The speed of the current in a river is 6 mph. A ferry operator who works that part of the river is looking to buy a new boat for his business. Every day, his route takes him 22.5 miles each way against the current and back to his dock, and he needs to make this trip in a total of 9 hours. He has a boat in mind, but he can only test it on a lake where there is no current. How fast must the boat go on the lake in order for it to serve the ferry operator's needs?

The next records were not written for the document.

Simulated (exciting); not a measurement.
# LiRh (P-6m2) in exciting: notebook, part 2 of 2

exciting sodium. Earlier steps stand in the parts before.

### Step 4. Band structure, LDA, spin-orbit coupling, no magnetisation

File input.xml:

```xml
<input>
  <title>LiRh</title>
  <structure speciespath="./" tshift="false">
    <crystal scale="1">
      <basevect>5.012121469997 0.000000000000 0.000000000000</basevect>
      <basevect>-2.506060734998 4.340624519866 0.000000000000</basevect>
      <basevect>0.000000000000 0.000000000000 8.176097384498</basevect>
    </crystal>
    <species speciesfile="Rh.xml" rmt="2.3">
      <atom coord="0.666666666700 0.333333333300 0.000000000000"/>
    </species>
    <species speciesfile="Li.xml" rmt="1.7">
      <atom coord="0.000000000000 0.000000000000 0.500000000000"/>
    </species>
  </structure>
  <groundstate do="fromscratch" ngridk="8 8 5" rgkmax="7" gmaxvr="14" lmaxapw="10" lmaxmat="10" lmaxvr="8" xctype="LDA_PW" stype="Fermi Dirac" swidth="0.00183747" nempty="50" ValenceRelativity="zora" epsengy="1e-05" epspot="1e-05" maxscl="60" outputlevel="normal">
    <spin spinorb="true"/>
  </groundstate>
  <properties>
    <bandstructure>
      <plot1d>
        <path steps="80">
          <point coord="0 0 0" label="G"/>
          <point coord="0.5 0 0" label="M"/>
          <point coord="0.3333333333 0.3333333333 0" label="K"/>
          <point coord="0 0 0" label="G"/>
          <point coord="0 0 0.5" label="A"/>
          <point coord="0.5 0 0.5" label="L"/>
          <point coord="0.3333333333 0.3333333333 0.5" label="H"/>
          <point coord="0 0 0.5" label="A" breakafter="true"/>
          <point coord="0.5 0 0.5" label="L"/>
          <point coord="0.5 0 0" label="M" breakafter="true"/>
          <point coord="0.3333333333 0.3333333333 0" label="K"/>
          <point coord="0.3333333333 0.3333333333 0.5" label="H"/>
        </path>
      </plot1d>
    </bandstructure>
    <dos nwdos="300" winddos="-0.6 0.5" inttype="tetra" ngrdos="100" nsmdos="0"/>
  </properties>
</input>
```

To determine how fast the boat must go on the lake in order to meet the ferry operator's needs, we first need to calculate the speed the boat needs to travel relative to the water.
Let's denote the speed of the boat in still water as B mph. Against the current, the speed of the boat will be B - 6 mph (since the current is flowing against the boat's direction). With the current, the speed of the boat will be B + 6 mph.
The ferry operator travels 22.5 miles each way against the current and back, so the total distance of the round trip is 45 miles. To make this trip in 9 hours, we can set up the following equation:
22.5 / (B - 6) + 22.5 / (B + 6) = 9
Multiplying both sides by (B - 6)(B + 6) to get rid of the denominators, we have:
22.5(B + 6) + 22.5(B - 6) = 9(B - 6)(B + 6)
Expanding the equation:
22.5B + 135 + 22.5B - 135 = 9(B^2 - 36)
45B = 9B^2 - 324
Rearranging the equation to form a quadratic equation:
9B^2 - 45B - 324 = 0
Divide by 9 to simplify:
B^2 - 5B - 36 = 0
Factor the quadratic equation:
(B - 9)(B + 4) = 0
B = 9 mph or B = -4 mph
Since the speed of the boat cannot be negative, the speed of the boat in still water must be 9 mph in order to meet the ferry operator's needs.